How a council's attempt to overturn an inspector's assessment of its housing land supply foundered in court

A High Court ruling has dismissed a council's attempt to challenge an aspect of an appeal decision, which found it had an inadequate housing land supply. But a key issue of whether housing oversupply should be taken into account for land supply calculations has been left unresolved, say legal experts.

London's Royal Courts of Justice
London's Royal Courts of Justice

A High Court judgment issued earlier this month concerned plans for 40 homes at Highnam on the outskirts of Gloucester. The case was brought by the local planning authority Tewkesbury Borough Council, which sought to challenge a key aspect of the recovered appeal decision. So far, so routine. The case was notable, however, for the fact that Tewkesbury was not seeking to overturn the ruling; which had seen the appeal dismissed by the secretary of state following the recommendation of his inspector. It therefore represented a rare example of an appeal victor challenging an inspector’s findings.

Making its case at a public inquiry in May 2018, Tewkesbury argued that it could demonstrate a five year housing land supply as required by the National Planning Policy Framework (NPPF). The council’s claim relied on the delivery of 704 homes above its joint core strategy target in the first seven years of the plan. Tewkesbury said this oversupply should be taken into account when calculating its land supply; producing a figure of 5.58 years. The inspector and the secretary of state disagreed, advising that the oversupply could not be "banked" for future years, concluding that the true figure was 3.99 years. The appeal was instead dismissed on grounds of design standards and protection of landscape character.

In February, Tewkesbury Council was granted leave to seek a judicial review of this aspect of the case. During subsequent hearings, a Tewkesbury planning officer stated that the appeal decision put the authority "at risk of sporadic, unplanned and piecemeal development".

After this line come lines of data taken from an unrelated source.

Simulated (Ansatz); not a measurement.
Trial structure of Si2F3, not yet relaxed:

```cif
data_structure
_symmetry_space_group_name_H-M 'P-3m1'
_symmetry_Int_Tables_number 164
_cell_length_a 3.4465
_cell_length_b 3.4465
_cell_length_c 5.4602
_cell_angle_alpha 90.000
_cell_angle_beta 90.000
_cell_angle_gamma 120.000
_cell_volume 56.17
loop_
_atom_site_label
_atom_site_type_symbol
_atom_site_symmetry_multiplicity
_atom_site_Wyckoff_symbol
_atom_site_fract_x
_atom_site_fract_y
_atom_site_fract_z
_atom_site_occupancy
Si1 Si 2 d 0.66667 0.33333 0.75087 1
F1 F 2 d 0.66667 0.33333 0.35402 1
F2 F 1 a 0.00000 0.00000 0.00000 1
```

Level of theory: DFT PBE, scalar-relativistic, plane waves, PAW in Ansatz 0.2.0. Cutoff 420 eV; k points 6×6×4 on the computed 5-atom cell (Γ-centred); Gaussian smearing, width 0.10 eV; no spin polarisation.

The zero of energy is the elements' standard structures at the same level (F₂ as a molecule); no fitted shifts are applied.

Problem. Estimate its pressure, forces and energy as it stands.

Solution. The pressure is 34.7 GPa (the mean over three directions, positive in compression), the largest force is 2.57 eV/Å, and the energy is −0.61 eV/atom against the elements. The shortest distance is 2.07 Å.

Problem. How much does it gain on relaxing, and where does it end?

However, Mr Justice Dove ruled that it would be inappropriate for the High Court to rule on this specific issue. He said: "The court should not proceed to determine this application, as it does not fall within the class of exceptional cases where the determination of an academic dispute about the reasons for a decision, rather than the decision itself, is warranted." Dove advised that the correct approach to calculating housing land supply "is a matter which can be perfectly properly ventilated and re-examined in a subsequent appeal if there is good reason to do so".

Law firm Shoosmiths represented land promoter Robert Hitchins, an interested party in the Tewkesbury case. Planning specialist and partner Tim Willis said a critical factor was the judge’s ruling that "appeal decisions are not binding precedents", which means that such arguments around housing land supply calculations can be adequately dealt with during future appeals. He added: "What comes across is that the courts won’t interfere with the planning judgments of inspectors or the secretary of state."

According to Willis, the judgment leaves unresolved the issue of whether an oversupply of housing in the early years of a local plan should affect calculations of housing land supply. Dove noted that national policy is "silent on the matter of oversupply". Annette Roberts, head of development at Tewkesbury Council, said it was "obviously disappointing" that the judge "declined to make any ruling on advance delivery and five year housing supply". "It means that these arguments still need to be had," she said. "It’s understood that the secretary of state may issue guidance on the matter but our position continues to be that it is correct to count previous advance delivery within five-year housing supply calculations."

Iain Gilbey, head of planning at law firm Pinsent Masons, said it was unlikely to be long before the question of oversupply comes up again at appeal. "I think it’s going to be tested all the time," he said. Gilbey said a series of cases centred on the issue may cause a judge to reassess whether "exceptional circumstances" exist to justify a court ruling on the matter – an exercise likely to be hindered by the absence of policy to interpret. "The only approach that can help us on this is the secretary of state publishing a written ministerial statement to supplement the NPPF – or for the next iteration of the NPPF to deal with this point," said Gilbey. "Anything else will be inconclusive."